What you should know about the latest HDMI video technologies.AudioWorks
HDMI 2.0, HDCP 2.2, 4K, UHD, UHD Premium, SUHD, HDR, WCG….OMG!
The amount of acronyms and numbers associated with new tv’s can be overwhelming and quite confusing. Here is a quick and simplified explanation of what it all means.
At the most basic level all of these terms can be broken into three categories. Signal, Resolution, and Color. Hold tight because the acronyms are going to start flying!
HDMI, or High Definition Multimedia Interface, is the physical path and connection for the audio/video (and sometimes even more) signal to travel through. Until recently we have been at HDMI version 1.4. The upgrade to version 2.0 was needed to support the bandwidth (amount of information that can be transferred) required by the new UHD (ultra high definition) standard. The upgrade to v2.0 means that if your tv is v1.4 it will not support the newest wide color gamut (WCG – many, many colors) and HDR (high dynamic range – difference between bright and dark areas on an image), as it cannot pass the information needed to obtain those specifications. However, v1.4 can do 4K. In fact all of the first and some of the second generation 4K tv’s are HDMI v1.4 as there was no HDMI 2.0 standard at the time of manufacturing. They simply cannot display HDR. It’s also worth noting that these versions speak specifically to the physical connector in the tv or source, not the cables. Any high speed HDMI cable will pass 4K and HDR. There are no HDMI 2.0 cables. Chances are your current cables are sufficient to use with 4K.
HDCP 2.2, or High-bandwidth Digital Content Protection, is the latest evolution of the digital copy protection designed to create a secure connection between a source and a display. This is so you can’t take the output from a source (a Blu-ray player, say) and plug it into some kind of recorder, to make a copy of the content. DRM, the encryption of the content itself, is a separate issue. HDCP doesn’t care what goes across the cable, as long as that cable is secure.
4K and UHD refer to resolutions, or the amount of dots within each frame of an image or video. The term 4K actually comes from the commercial cinema resolution of 4096 x 2160 (horizontal lines of resolution x vertical lines of resolution). This, however is not the consumer standard resolution for 4K. 4K, or UHD uses a resolution of 3840 x 2160. For all intents and purposes, the terms 4K and UHD, or Ultra High Definition are used interchangeably and would only be argued as different by the most tech-savvy of tech heads.
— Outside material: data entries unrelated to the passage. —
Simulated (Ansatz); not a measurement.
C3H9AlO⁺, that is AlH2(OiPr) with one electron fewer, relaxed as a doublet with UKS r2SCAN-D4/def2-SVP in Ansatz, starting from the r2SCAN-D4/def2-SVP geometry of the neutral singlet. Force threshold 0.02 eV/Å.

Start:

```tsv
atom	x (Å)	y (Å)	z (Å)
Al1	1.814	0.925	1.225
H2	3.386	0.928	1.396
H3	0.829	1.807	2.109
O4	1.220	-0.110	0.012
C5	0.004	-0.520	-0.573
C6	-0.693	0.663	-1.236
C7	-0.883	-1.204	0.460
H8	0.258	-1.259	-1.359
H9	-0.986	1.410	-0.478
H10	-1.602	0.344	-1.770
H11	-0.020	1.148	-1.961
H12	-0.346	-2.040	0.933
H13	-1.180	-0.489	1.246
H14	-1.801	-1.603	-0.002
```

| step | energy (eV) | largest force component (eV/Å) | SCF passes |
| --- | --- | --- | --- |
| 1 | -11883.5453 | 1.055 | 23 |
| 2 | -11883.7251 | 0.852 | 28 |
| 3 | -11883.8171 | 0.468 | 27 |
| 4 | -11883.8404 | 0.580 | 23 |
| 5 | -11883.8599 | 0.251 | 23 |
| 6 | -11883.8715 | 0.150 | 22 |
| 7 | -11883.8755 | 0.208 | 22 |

UHD Premium is a certification created by the UHD Alliance (a group formed to attempt to standardize the new formats to better help consumers). The certification is applied to TV’s that meet or exceed certain performance minimums. If you buy a TV with the UHD Premium badge you can be certain your TV is able to fully take advantage of the new advances in 4K content, including high dynamic range (HDR) and wide color gamut (WCG).
HDR, or high dynamic range is in reference to the tv’s ability to display a much wider range of colors and brightnesses.HDR expands the range of both contrast and color significantly. Bright parts of the image can get much brighter, so the image seems to have more “depth.” Colors get expanded to show more and brighter reds, blues, and greens. The current color standard has the ability to display around 16.7 million colors. With HDR that number goes up to about one billion colors. This results in richer colors with deeper blacks and brighter whites.
WCG, or wide color gamut pertains specifically to the larger, or wider, color standard and the ability of the tv to actually display all or most of the colors in that gamut. Using a wider color gamut means that the tv can get closer to displaying colors as we see them in real life.
4K by itself isn’t much of an improvement over our current 1080p HD, but when you add HDR and WCG you get a significantly better image and experience. HDR is the newest evolution of TV and its here to stay. The largest improvement to picture quality since going from Standard Definition to High Definition.